Seven years have passed since that resurgence, and the storm has only grown stronger. The chants have gone digital, the grievances sharper, and the government’s response still as always defensive, dismissive, and deaf. The IPOB movement continues to resonate across eastern streets and diaspora channels, but the internal cracks are now louder. Who exactly is included in this second coming of Biafra? The geography has expanded, but consensus has shrunk.
Because, as the country runs from office to office in confusion, there is greater confusion among the ‘Biafrans’ themselves. The question of identity is still not solved. Dissenting voices rise every day from the many tribes of the Niger Delta. Here and there, they always throw up that exclusion threat to the Igbos: we are not Biafrans. How can this help the cause?
What are the core Biafrans doing about it? If, after fifty years, the mistake of Ojukwu is not corrected, what is the guarantee that this new age agitation will end differently? What makes us think that Kanu will not end up in history books as the second Ojukwu, who did not win Biafra?
Referendum for Whom?
Biafra may have the international sympathy it lacked in the ’60s. It may even have the digital organisation and cultural momentum. But referendum for whom, particularly? That question cannot be answered without addressing identity and geography.
Suppose those dissenting voices are not being listened to or followed up on in the backdrop of the bigger agitation, which I believe is not being done until it becomes unavoidable. Is the whole agitation not a case of a debtor begging his creditor for life while annihilating those who owe him?
Many have said Nigeria has remained one in terms of the northern Hausa/Fulani hegemony, which has caused national disaffections. Fair point. But will Biafra then become a country of the East and South on Igbo terms? What is worth doing is worth doing well.
I reckon there is no better time for Biafra to be born. And, as a Niger Deltan, despite the biases and archetypal views my people have for the Igbos, I am not bothered about which country I belong to. I am currently a Nigerian, a patriotic one at that. But there is nothing I have particularly gained from the government, so to speak.

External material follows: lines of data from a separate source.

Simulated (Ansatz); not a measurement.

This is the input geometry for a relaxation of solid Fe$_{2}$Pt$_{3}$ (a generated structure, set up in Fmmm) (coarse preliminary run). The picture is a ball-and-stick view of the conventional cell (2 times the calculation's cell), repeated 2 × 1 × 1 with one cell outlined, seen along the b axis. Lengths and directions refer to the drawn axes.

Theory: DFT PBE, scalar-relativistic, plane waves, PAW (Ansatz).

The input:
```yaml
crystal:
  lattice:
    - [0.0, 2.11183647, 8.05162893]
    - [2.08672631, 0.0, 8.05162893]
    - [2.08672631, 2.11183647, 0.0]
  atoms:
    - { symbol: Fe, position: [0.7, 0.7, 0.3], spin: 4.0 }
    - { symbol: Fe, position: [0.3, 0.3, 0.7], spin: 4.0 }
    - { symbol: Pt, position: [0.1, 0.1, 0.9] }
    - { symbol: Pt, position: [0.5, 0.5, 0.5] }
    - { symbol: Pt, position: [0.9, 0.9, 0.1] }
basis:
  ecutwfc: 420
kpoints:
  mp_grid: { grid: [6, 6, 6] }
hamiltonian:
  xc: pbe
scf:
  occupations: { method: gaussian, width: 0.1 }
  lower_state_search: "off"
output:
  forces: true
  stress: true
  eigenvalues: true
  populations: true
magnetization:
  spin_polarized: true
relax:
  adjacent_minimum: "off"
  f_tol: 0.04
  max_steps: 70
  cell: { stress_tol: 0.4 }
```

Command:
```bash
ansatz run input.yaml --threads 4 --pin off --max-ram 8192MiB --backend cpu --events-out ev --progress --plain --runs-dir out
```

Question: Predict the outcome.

I didn’t receive the best education because I couldn’t afford to attend a private institution or travel abroad. All my life, I’ve seen generator-generated power, even to keep my phone alive or to blend pepper, that is, if I’m too weak to use the mortar.
I drink well water from the same land polluted by oil activities, or borehole water we dug ourselves, except when I have money for ‘pure’ water, or I’m a big boy with bottled water. Getting a job was a struggle after my university years. Prices of commodities have never been at a fair level. Security agents would rather harass me with their government-given guns than become a refuge.
My roads break the bones of the car before they break the tyres. My home suffers from environmental erosion, oil spillage, and policy silence. So, whether I end up a Biafran or remain a Nigerian is not a big deal to me, except that, as it is, it seems my people and I are being conscripted into another country, the same way 1914 made us Nigerians without our opinion.
It is either the Biafran Map is restructured (now that’s funny) to fit only the Igbos, or the core agitators embark on far-reaching consultations with the southern tribes. There needs to be an agreement among the South and the Igbos on the political structure of Biafra. Only then can the fears and suspicions be doused. Only then can there be one voice for the referendum.
Nigeria remains economically dependent on the Niger Delta, and if they join forces, Nigeria will be severely impacted. But what is being done? There has to be a unity of purpose. Otherwise, this call for a referendum sounds to the southerners like another Berlin Conference amalgamation reborn. Without the proper thing done, the whole Biafra or burst is a jamboree. I know my head will go for such utterance, but I think it has become a case of ajeku iyaloje (forgive my spelling).
A Fire Burning Wet Things
The current wave of the agitation, albeit strong and resolute, seems like a fire burning wet things. By the time the fire is quenched, one would find some tiny things unburnt because the one who set it thought all was dry.
The foundational things, seemingly unimportant, must be taken into consideration, handled and positively dusted before other things are gone. Agitators must know who the Biafrans are before agitating for Biafra; right now, the cart is still before the horse.
We must remember that Isaac Adaka-Boro had once declared a Niger Delta Republic, long before Biafra was conceived. That secession attempt was both out of anger against the Nigerian federal government and against the Eastern Region government. Over the years, the political hate for the latter has accumulated, built into a bigger and careless disrespect for the Igbos. That bias must be fixed. That hate must be cast away.
And the best way? A consultation table, whether round or square.
Meanwhile, while we debate whether all the southerners are Biafrans, there are still voices in the east pushing for restructuring. Another group wants Igbo presidency, restructured or not. So, three divergent demands from the same people, Biafra, restructuring, and presidency, which also raises the question: among the Igbos themselves, who are the Biafrans?
Referendum or no referendum, the identity and geographical issue must be put to bed, once and for all.
Southern politicians often claim that the North is holding the country hostage. But rather than waste every other person’s time with an ill-prepared agitation, why not channel that grievance into a successful restructuring and force the northern cabals into releasing the political reins of this nation?
That, I believe, will be more beneficial and more efficient. Yours sincerely.